When we went to the UK to visit our family for the holidays, four-year-old granddaughter ABC watched the Disney film Encanto frequently. I was impressed with it but hadn’t realized how popular it had become until after we returned to the US and it seems that I run into commentary on it several times a week, including news that the soundtrack and individual songs from Encanto have been appearing in high positions in the Billboard charts.
For the few of you who may not know, Encanto tells the story of the Madrigal family from Columbia who use their magical gifts to help their community. Granddaughter Mirabel appears not to have been given a magical gift but her strong love for her family and their home powers the story.

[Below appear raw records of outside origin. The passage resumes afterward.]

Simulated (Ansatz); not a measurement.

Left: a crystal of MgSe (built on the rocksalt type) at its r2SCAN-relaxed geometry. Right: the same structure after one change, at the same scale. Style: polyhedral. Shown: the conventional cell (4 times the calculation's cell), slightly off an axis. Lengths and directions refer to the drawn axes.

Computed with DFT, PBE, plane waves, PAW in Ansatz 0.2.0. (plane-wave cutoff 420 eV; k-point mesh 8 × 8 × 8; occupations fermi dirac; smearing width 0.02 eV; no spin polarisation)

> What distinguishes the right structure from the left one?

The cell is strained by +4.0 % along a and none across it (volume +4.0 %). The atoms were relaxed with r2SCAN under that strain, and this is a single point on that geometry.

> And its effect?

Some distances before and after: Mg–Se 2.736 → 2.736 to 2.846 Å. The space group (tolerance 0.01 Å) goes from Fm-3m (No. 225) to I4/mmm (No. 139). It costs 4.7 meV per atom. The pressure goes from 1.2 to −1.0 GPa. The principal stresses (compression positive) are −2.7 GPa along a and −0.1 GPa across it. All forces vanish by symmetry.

Much of the commentary that I’ve seen concentrates on how important it is to have this portrayal of a Latinx family and story, along with inclusion of Spanish in the dialogue and songs. I agree with this point but want to note some other ways that this film feels inclusive to me. As someone whose family is racially diverse, I appreciate that the Madrigals have Indigenous and Black roots, as well as (presumably) European. As someone who wore glasses from a young age, I love that Mirabel wears glasses. I could get all metaphorical about clarity of vision, but I won’t. It’s just nice to see a positive portrayal of a girl who wears glasses in an animated movie.
The biggest point of inclusivity for me is the complexities of the family relationship. The most popular song in the soundtrack, the ensemble piece “We Don’t Talk about Bruno”, reminds me that my own family had an uncle that was seldom mentioned for mysterious reasons. We see Mirabel and her non-magical father struggle with finding their place within the family, which is a familiar issue in many families, for example, when a very sports-oriented family has a member who would rather be singing in the chorus than out on the field with a ball.
We also see the double-edged sword of trying to live up to family expectations. While it’s admirable that members of the family want to use their gifts to serve the family and the community, it’s all too easy to see each only for that one gift and not for the complex being that they are. This leads to feeling that it is only that gift that makes you valuable or loved. The clearest expression of this is “Surface Pressure”, the song that Mirabel’s sister Luisa sings. Luisa’s gift is that she is very strong, so she is much in demand at home and in the village. The song shows how difficult it is to deal with the pressure of those demands and her own worries and insecurities. She sings, “Under the surface/I’m pretty sure I’m worthless if I can’t be of service.” Ouch. How often in our families do we pigeonhole someone in a specific role, overlooking other attributes and gifts they bring? How often do we take for granted the work that someone does or make it seem that they are only valuable in what they can do, not in who they are as a person?
To me, among Mirabel’s gifts are love, thoughtfulness, insight, curiosity, caring, and truthfulness. None of them are “magical” but the results of them can be miraculous.
They can be for our own families and communities, too, if we honor those gifts and each other as Mirabel does.